Maryam Rajavi – jurists conference – Paris

When officials in Europe or the United States acknowledge that the terror tag was “a goodwill gesture” toward or a step to “improve ties” with the mullahs, do we not have to call this but a tragedy?

Accusing the Mojahedin of terrorism has no legal basis; it is a deal with the religious fascism ruling Iran. The terror tag against an antifundamentalist movement is a fatal political error, and counter to the war on terrorism and fundamentalism.

This unwarranted tag has worsened the situation of human rights in Iran. The European Union and the United States bear responsibility in this respect.

Mr. Chairman,

Ladies and gentlemen,

I am delighted to be here today among the most eminent jurists, political personalities and human rights advocates.

Before all else, I must extend my gratitude to Mr. Christoph Pettiti, who initiated this conference, to Mr. Henry Leclerc, and Prof. Bernard Bouloc for their remarks, and to Prof. Eric David, the Right Hon. Lord Slynn of Hadley, Prof. Jean-Yves de Cara, Prof. Bruno Nascimbene, Prof. Henri Labayle, Prof. Bill Bowring, Prof. Douwe Korff, Dr. Jorg Arnold, Mr. Wolfgang Kalak, Dr. Reinhard Marx, Mr. Keneth Lewis and Mr. Sofian Osman for their rich legal opinions, which reflect the conscience of Europe’s justice-seeking public, affirm that the struggle of the People’s Mojahedin (PMOI) was a legitimate resistance and that the inclusion of the PMOI in the terrorist list lacked credibility, violating the movement’s fundamental rights, including the right to self-defense.

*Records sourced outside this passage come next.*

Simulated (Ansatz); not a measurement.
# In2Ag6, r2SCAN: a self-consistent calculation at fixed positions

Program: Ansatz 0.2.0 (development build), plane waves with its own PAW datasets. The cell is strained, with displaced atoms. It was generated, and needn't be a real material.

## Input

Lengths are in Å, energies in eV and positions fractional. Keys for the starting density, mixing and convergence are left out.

On behalf of 120,000 martyrs of the Resistance, either executed or tortured to death in my homeland without the right to counsel, on behalf of teenage girls raped before execution on Khomeini’s fatwa, and on behalf of prisoners whose blood was drained before execution, I extend my appreciation to you for your dignified defense of the victims.

Your legal opinions also constitute precious documents in defending the rule of law, as well as democratic and humanitarian values for which millions of Europeans offered sacrifice. Today, however, these values have become a victim of trade and realpolitik.

When officials in Europe or the United States acknowledge that the terror tag was “a goodwill gesture” toward or a step to “improve ties” with the mullahs, do we not have to call this but a tragedy?

When the EU-trio offered Tehran that in return for limiting its nuclear program they would keep the Mojahedin on the terror list, this tragedy became an unprecedented scandal.

From a humanitarian perspective, the terror tag against the opposition to a regime, which stones women to death and executes 16-year-old girls, is tantamount to the fatwa to kill and suppress dissidents. It is a tool to apply psychological torture and break down political prisoners.

This designation has so emboldened the mullahs that when questioned about the massacre of 30,000 political prisoners in 1988, they respond that those executed were the ones on the terrorist lists of Europe and the United States.

The terror tag against the Mojahedin violates the right to resist against tyranny.

The declaration on human rights and citizenry written in Paris 211 years ago reiterated, “When the state violates the rights of its citizens, uprising is the most sacred right and an inalienable duty.” The Universal Declaration of Human Rights has recognized the right to rebel against tyranny.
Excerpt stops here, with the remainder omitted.